[XML-SIG] Handling of character entity references
Mike Brown
mike@skew.org
Tue, 27 May 2003 03:40:00 -0600
Tamito KAJIYAMA wrote:
>Mike Brown <mike@skew.org> writes:
>|
>| You said you're using SAX to produce HTML from XML, so I assume the XML
>| parser is calling the event handler methods in your ContentHandler. When
>| ContentHandler.characters() is called by the parser to notify your
>| application about character data, a Unicode string is passed as the
>| content argument (as long as expat is your underlying parser). This is
>| probably not how it worked when your application was originally written,
>| prior to the omnipresence of Unicode in Python.
>|
>| Whatever mechanism you are using to produce HTML (I'm not going to guess
>| how you're doing that) will be running the Unicode string through an
>| encoder, perhaps just using the built-in encode() method on the Unicode
>| string object, to produce EUC-JP or ISO-2022-JP byte strings for output.
>|
>| Of course this isn't automatic, but my point is that (hopefully) your
>| HTML-producing SAX application will be written (by you) such that it
>| does do the encoding (at the last step before output, preferably), and
>| will be smart enough (because you wrote it that way) to write character
>| references when the codec doesn't handle a particular Unicode character.
>
>Hmm, I've still missed the point. Do you mean that there is a
>codec with an error handling scheme that translates undefined
>characters into appropriate character references?
>
No.
> The SAX
>application of mine does not have (of course) such a mechanism
>that would "write character references when the codec doesn't
>handle a particular Unicode character," since it does not rely
>on Unicode support at all.
>
>
And that's a problem now, as your script below demonstrates
>Let me make the discussion a bit more concrete. The following
>script effectively reproduces the problem that I encountered.

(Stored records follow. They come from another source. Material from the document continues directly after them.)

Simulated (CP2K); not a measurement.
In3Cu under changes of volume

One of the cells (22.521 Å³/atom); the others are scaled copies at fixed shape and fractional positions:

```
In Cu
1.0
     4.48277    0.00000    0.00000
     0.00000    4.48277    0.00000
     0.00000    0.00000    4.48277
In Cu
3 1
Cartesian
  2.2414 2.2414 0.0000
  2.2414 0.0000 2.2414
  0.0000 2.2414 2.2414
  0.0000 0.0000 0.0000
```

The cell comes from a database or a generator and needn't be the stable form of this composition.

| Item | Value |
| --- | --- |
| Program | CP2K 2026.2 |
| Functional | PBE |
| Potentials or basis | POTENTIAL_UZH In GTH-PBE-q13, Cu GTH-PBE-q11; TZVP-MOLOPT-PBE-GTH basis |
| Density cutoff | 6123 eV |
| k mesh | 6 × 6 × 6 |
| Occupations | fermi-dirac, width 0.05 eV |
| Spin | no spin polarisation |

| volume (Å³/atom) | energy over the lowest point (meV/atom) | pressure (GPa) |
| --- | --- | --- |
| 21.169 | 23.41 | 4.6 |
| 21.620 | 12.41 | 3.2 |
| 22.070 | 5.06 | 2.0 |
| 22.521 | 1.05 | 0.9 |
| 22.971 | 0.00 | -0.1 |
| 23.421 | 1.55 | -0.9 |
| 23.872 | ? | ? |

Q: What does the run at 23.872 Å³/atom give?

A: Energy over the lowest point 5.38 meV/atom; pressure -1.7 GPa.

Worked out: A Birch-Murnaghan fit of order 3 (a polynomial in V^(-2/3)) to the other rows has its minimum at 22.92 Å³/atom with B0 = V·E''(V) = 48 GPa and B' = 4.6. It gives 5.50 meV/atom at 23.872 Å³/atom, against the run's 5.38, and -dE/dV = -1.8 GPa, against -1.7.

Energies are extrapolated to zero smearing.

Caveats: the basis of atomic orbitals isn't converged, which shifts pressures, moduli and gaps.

>(I rewrote the same conversion logic in SAX2.)
>
>--------------------------------------------------------------
>import StringIO, string
>
>from xml.sax import saxutils, sax2exts
>
>class MyHandler(saxutils.DefaultHandler):
> def characters(self, content):
> if string.strip(content):
> print "DEBUG:", repr(content)
> print content
>
>DOC = """\
><?xml version="1.0" encoding="EUC-JP" ?>
><!DOCTYPE doc [
><!ENTITY eacute "é">
>]>
><doc>
><p>Isto é uma caneta.</p>
><p>\244\263\244\354\244\317\245\332\245\363\244\307\244\271\241\243</p>
></doc>
>"""
>
>parser = sax2exts.make_parser(["xml.sax.drivers2.drv_xmlproc"])
>parser.setContentHandler(MyHandler())
>parser.parse(StringIO.StringIO(DOC))
>--------------------------------------------------------------
>
>In Python 1.5.2, the method ContentHandler.characters() ends up
>receiving byte strings in both EUC-JP and Latin-1 encodings.
>That's why I had to reinvent the wheel (namely, the "char" tag).
>
>
Right.
>On the other hand, in Python 2.x, the script will raise an error
>like this:
>
>UnicodeEncodeError: 'ascii' codec can't encode character '\ue9' in position 0: ordinal not in range(128)
>
>AFAIK, the standard "ascii" codec does not have such a nifty
>feature that would automatically translate unknown characters
>into appropriate character references. So, I can't see what you
>meant in the last paragraph quoted above. Could you please
>elaborate your assumption in the last paragraph? (What I'm
>afraid is that I might miss something new and important in
>recent versions of Python and PyXML.)
>
>
I am trying to say that your application does not have to rely on your
'char' tag hack under Python 2.x because you are now *able* to write it
in such a way that it doesn't do something foolish like "print content"
when content is a Unicode string and sys.stdout is an ASCII console. :)
For example, if you change that print to
print ''.join([c.encode('ascii', 'ignore') or "&#%d;" % ord(c) for c in
content])
then you will at least be able to see it on your terminal, serialized
with all non-ASCII characters represented by NCRs.
If you were writing to a file rather than sys.stdout, you would want to
change the 'ascii' in the line to 'EUC-JP' or whatever.